Raising “Free Range” Kids in Germany

I’m concluding my Christmas holidays now here in America, so it’s natural for me to once again think about how different my life would be if I were living in America instead of in Germany, especially as a mother.

Despite all my good intentions to not shop as much and my otherwise disciplined nature about spending money, I’ve continued the shopping spree which I had started on my last visit last October/November. All of these pre-Christmas, thanks to the economy, and of course post-Christmas sales have been too difficult for me to resist. Along with stocking up for Christmas presents for next year, I’ve been noticing what sort of toys are out on the market for children. My husband and I made a quick stop into Pottery Barn Kids when I first saw “Melissa and Doug” toys. I had previously read references to this brand on several parenting related web forums and sites. They were obviously regarded as nice, so I checked them out of curiosity. Maybe they would make a nice gift for one of our friends back in Germany.

I saw wooden puzzles, a set of wooden food that you could cut with a wooden knife and cutting board, wooden block sets and other wooden and cloth toys. They were certainly nice, especially when compared to the piles of plastic toys which were largely battery operated filling rows of toy bins in my American nephews’ house. In contrast, I realized that we had most of these toys back home and that they were in fact considered “normal” in Germany: Haba, Selecta, even Aldi and Lidl had their own “Made in Germany” brand of wooden toys.

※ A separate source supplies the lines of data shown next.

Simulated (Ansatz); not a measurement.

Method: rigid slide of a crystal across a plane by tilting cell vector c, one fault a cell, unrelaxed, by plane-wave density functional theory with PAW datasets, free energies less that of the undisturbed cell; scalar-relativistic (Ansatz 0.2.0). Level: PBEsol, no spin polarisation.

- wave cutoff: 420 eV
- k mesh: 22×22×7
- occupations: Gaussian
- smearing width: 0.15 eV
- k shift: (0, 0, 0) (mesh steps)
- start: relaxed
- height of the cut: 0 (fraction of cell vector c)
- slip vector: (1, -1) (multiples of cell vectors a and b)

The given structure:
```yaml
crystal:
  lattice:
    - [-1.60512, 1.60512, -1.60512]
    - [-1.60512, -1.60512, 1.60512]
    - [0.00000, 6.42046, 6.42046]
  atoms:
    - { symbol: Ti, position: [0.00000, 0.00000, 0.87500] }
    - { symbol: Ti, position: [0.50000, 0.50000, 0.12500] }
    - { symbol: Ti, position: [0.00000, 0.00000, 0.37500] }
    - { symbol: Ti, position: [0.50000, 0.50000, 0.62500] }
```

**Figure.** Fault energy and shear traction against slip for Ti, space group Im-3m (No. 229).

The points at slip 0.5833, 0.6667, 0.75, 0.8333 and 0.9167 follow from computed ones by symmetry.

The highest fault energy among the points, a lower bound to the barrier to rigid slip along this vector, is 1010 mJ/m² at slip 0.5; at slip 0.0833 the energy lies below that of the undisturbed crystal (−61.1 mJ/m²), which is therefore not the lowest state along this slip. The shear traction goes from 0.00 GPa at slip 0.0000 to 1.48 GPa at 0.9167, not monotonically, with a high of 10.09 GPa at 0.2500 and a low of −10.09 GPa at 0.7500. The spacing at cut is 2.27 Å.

In addition to playing with toys made with more synthetic materials, I also realized that my children were getting less fresh air in America. The reason has been discussed ad nauseum; Americans drive far more. While every situation is of course different, the majority of Americans are dependent on cars to get from point A to point B, such as my (American) family. Furthermore, there aren’t sidewalks in the new development they live in now. I take my girls for walks, and we walk on the streets, which are luckily more like private driveways, but it’s discomforting nonetheless when you are trying to teach your kids about road safety. Plus we have to drive to the nearest playground.

In our small town in Germany, we are able to walk to the city center and walk to our playgrounds. My husband and I have chosen to send our daughters to a Kindergarten with a Krippe (day care/nursery) which is a 20-minute walk away (though I admit we often drive there so that my husband can bring them on his way to work and to accommodate tight nap horizons). There are though three other kindergartens in our neighborhood within a five-minute walk. Of course this is not a possibility everywhere in Germany, but it’s also not unusual for children to walk by themselves to school including to Kindergarten from age six onwards.

These comparisons reminded me of Lenore Skenazy’s book, Free-Range Kids: Giving Our Children the Freedom We Had Without Going Nuts with Worry, which makes the case to encourage your (American) kids to be more independent by doing things such as walk to school by themselves. The book and its discussion made me relieved that this was pretty irrelevant where we live. Despite the challenges of living in Germany, far from home, I am grateful that my kids have escaped the hold of Disney, get to effortlessly play outside daily and can walk to school and Kindi all by themselves without much debate, fuss or effort. We can focus on so many other nicer things in our lives, such as where to go for the next Ferien (school holiday)!